The Dodd-Frank Wall Street Reform and Consumer Protection Act

This act is a federal statute that is a product of the financial regulatory reform agenda of the U.S. congress. Barack Obama signed it on July 21st 2010. It was proposed to the House of Representatives by Barney Frank and to the Senate Banking Committee by Chris Dodd in December of 2009. It was formed in response to the recent recession (which some blame on lax federal financial regulations) and is the most drastic transformation of the U.S. financial regulation system since the Great Depression. It affects every federal agency of financial regulation and many other facets of the financial services field.

The goal of the act is stated as follows "To promote the financial stability of the United States by improving accountability and transparency in the financial system, to end 'too big to fail', to protect the American taxpayer by ending bailouts, to protect consumers from abusive financial services practices, and for other purposes." The act is divided into 16 titles. The changes promote transparency and transfer power from certain existing agencies, such as the U.S. Securities and Exchange Commission (SEC), Federal Reserve (known as the Fed)and teh Federal Deposit Insurance Corporation (FDIC). New agencies were created as part of the Act, including the Office of Financial Research and the Bureau of Consumer Financial Protection. There are no longer exemptions for investment advisers with small client bases seeking to escape regulation. Likewise, certain entities that aren't technically banks but act as such will be regulated as if they are banks. The Act's complete historical significance has not yet been fully realized, as it has been in effect for less than a year.
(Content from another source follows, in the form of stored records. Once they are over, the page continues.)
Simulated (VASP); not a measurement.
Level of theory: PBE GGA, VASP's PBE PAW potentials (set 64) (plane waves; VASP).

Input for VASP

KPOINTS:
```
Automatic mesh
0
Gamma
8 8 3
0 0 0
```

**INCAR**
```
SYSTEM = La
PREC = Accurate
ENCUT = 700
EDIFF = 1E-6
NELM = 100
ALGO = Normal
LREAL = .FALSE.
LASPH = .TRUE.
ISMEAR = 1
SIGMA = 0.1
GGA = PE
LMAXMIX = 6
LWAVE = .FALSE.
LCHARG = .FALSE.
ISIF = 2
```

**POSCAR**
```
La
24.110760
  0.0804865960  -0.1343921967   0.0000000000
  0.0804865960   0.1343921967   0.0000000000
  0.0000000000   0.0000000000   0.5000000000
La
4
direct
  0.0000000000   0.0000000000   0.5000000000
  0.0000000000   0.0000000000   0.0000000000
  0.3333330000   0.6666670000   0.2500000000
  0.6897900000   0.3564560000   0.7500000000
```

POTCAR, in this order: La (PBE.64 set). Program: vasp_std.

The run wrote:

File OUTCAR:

The Act has also increased the rights of whistleblowers. The US government loses millions of dollars annually to corporate fraud. It relies on brave employees or otherwise knowledgeable whistleblowers to step forward and report any deception to the SEC. This new provision in the Act applies only to individuals with knowledge concerning businesses that must report to either the SEC or the US Commodity Futures Trading Commission (CFTC). The reward given to these individuals ranges from 10 - 30% of any sum above $1 million collected from the wrongdoer in a judicial action. The whistleblower, in order to claim the reward, these three conditions must be true: 1.) the relator informed the SEC or CFTC with the details of fraud 2.) The knowledge must have been acquired through independent analysis or otherwise be unique to the whistleblower 3.) The government could not have been aware of the fraud through other avenues. At the conclusion of the case, the SEC or CFTC has the authority to determine the amount of reward for the whistleblower, based on the value of the information or amount of aid given. A further provision allows the whistleblower to conceal his or her identity until the reward is secured. In this case, he or she would file a claim through a lawyer and only be revealed once the recovery became certain. 

This provision in the Act was inspired by the False Claims Act, the original qui tam provision. However, there is a pertinent distinction to be made between the two acts. the False Claims Act pertains only to financial fraud perpetrated with injury to the government. The Dodd-Frank Act, on the other hand, is much more broad, applying to financial fraud by a business that reports to the SEC or CFTC. Additionally, the Dodd-Frank Act allows individuals with many more relationships to the company to report a whistleblowing claim (i.e. employees, suppliers, board members or even customers).